More than 500 foreign entities, including asset managers, have obtained access to China’s onshore bond market, and official reserve holdings of Chinese yuan (CNY) assets have reached US$70 billion-$120 billion (A$90.7 billion – A$155.5 billion).

The network of People’s Bank of China (PBoC) swap lines, offshore clearing banks and Renminbi Qualified Foreign Institutional Investor (RQFII) quotas spans the globe.

Standard Chartered said that given China’s important role in the global economy, a more accessible currency opens up important new opportunities for investors and corporate treasurers.

“However, there are also potential pitfalls; in foreign exchange markets, for example, liquidity in non-deliverable FX trading is already thinning, and corporates need to prepare for substantially more two-way variability in the USD-CNY cross in the medium term.

“We expect China to achieve its stated goal of “managed convertibility” – a medium-term steady state – by 2018.

“Restrictions on most capital transactions with a genuine economic basis will have been considerably reduced by then, with tight controls likely to be maintained only on short-term flows and those viewed as speculative.”

The PBoC has committed to launching a series of reforms in 2015 to make the RMB more freely useable and bolster the case for the currency’s inclusion in the SDR basket.

Standard Chartered expects this to be followed by a range of new steps over 2016-18 as China makes steady progress toward managed convertibility.

“Renminbi invoicing has grown much faster in recent years than we had expected, and now accounts for 24.6 percent of China’s total merchandise trade.

“We expect this to rise to 38 percent by 2017 and as much as 46 percent by 2020.”

Turning to the broader dimensions of RMB internationalisation; with the IMF holding informal talks on China’s possible inclusion in the SDR basket and its board scheduled to meet on the subject in October, Standard Chartered assigned a 60 percent probability to the CNY’s SDR inclusion this year, as it broadly meets the technical requirements, “with a very high likelihood of inclusion by 2020 at the latest”.

“We also see a strong case for official reserve diversification into Asian currencies – and an exceptionally strong case for reserve allocation to CNY assets.

“China’s markets are deep, its internal and external balances are strong, it has the world’s largest FX reserves, and it is a major trading counterparty.

“Its assets are highly rated, and the currency has a negative correlation to broader asset-market volatility.

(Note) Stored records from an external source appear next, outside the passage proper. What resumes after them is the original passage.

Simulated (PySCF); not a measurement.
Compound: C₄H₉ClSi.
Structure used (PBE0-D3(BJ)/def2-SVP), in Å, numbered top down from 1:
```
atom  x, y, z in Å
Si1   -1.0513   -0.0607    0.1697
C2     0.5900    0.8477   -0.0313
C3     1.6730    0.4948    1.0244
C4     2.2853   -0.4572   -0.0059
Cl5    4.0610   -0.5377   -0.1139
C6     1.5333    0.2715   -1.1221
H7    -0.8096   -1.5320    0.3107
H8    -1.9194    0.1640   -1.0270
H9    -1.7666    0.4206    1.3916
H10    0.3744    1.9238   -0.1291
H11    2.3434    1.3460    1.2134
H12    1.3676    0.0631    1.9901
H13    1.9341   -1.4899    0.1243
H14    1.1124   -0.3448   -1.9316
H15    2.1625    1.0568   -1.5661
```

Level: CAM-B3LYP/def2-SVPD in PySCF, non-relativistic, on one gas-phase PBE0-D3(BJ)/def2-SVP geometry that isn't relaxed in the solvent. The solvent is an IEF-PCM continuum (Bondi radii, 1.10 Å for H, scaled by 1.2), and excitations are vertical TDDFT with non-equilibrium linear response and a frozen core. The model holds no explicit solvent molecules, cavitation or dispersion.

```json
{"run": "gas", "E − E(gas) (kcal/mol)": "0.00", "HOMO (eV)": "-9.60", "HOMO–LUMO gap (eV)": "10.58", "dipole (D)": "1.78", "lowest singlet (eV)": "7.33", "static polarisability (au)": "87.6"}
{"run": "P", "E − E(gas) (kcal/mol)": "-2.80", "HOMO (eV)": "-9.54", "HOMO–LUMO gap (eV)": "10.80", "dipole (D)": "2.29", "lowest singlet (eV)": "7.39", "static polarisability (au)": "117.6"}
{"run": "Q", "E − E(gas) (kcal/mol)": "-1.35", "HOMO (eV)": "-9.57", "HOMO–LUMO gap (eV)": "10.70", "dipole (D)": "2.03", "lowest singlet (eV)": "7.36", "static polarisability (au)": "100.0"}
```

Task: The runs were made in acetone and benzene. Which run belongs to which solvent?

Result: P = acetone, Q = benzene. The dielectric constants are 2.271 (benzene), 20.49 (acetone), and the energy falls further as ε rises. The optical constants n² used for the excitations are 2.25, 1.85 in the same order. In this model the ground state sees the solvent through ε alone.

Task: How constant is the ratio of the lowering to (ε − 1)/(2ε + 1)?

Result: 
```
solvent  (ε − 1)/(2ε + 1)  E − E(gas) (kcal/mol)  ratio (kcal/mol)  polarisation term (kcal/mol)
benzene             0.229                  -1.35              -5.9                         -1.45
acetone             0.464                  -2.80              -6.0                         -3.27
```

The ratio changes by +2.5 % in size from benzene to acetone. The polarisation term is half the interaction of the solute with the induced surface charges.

“Looking out to 2020, the emergence of new trade corridors and intra-EM trade growth should further boost the CNY’s prospective role as a major reserve currency,” Standard Chartered said.

Standard Chartered’s Robert Minikin, head, Asia FX Strategy, said: “The policy reforms driven by China’s Renminbi internationalisation ambitions still have plenty of momentum.

“Even during the course of writing this report, important reforms have been announced, including new steps towards interest rate liberalisation onshore and new channels for offshore banks to access onshore funding.

“The past five years have seen an enormous amount of positive and exciting development in the Renminbi internationalisation story; we think the future narrative will prove even more compelling,” Minikin said.